Travel urged to adopt gaming tactics

Travel urged to adopt gaming tactics

Travel could benefit from adopting aspects of the online gaming world and with frequent flyer programmes is virtually already doing so

Travel could benefit from adopting aspects of the online gaming world – and frequent flyer programmes are close to doing so already.

Strategy game site eRepublik co-founder and chief executive Alex Bonte told the Travolution Summit there is great potential for travel firms developing their own ‘virtual currency’.

eRepublik was launched in 2007 to exploit the growing power of community online and disrupt the conventional computer game model based around consoles and physical hardware.

He said the rise of social, local and mobile is poised to transform the online travel industry enabling to it move away from price and convenience and embed itself within the online community.

“In my time travel was about price and convenience, now people who will be able to add to that social and mobile will do very well. I would be focusing on leveraging Facebook as one of the tools that really helps me make the whole travel experience much more social.”

Asked what aspects of gaming would be transferable to travel, he said: “Bringing a virtual currency element into online travel sites is very interesting.

“A frequent flyer programme is like a game, it has some gamification, a lot of the things we use in games. There are a lot of things that the travel industry can learn from the travel industry.”

eRepublik’s games are free to play but users are encouraged to buy credits or virtual currency to buy virtual goods. Bonte said the sector enjoys 95% margins.
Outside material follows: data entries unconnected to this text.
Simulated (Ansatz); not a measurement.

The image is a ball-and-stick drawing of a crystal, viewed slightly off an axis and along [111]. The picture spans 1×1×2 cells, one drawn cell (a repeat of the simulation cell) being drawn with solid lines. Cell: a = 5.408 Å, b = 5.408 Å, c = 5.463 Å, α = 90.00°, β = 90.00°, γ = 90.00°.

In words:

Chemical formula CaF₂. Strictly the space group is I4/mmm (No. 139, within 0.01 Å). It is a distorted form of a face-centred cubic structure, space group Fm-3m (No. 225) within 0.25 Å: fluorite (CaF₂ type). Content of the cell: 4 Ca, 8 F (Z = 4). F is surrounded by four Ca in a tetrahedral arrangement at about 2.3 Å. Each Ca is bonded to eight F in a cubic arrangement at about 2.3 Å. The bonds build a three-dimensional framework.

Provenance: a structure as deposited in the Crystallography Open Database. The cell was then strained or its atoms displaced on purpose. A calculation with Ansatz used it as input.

He said the concept was to disrupt the traditional gaming industry by offering games players could access on their PCs without having to buy expensive hardware and software.

A game could be created for just £10,000 to £15,000 and then built by the community, he said – a stark contrast to the tens of millions of pounds spent developing and marketing conventional games.

Bonte said that travel gave him the “online bug”, but that a stint at Lastminute allowed him to see how the impact of the big players was undermining differentiation and profitability.

“We could see the margins coming down and we could see we were all selling the same things. The importance of community was starting to come but there was no customer loyalty.

“It’s interesting to see that’s still the case, but the opportunity in travel in terms of doing something different is going to come and actually I think it is here now,” he said.

Bonte said there were opportunities for small firms with innovative technology to win out over the big players who are too slow to adapt, as long as the newcomers get their marketing right.

Fellow former Lastminute colleague Lopo Champalimaud, co-founder and chief executive of health and beauty site Wahanda, said: “You have a lot of benefits built into the travel industry. You can layer in a lot of consumer experience above the travel experience. Is it difficult? Yes. But I do not think anything is impossible.”

Champalimaud, who told the summit lack of innovation had cost Lastminute the chance to ‘be Groupon’, added he thought too many firms use complexity as an excuse not to innovate and the secret to success was creating something harmonious and simple for the consumer.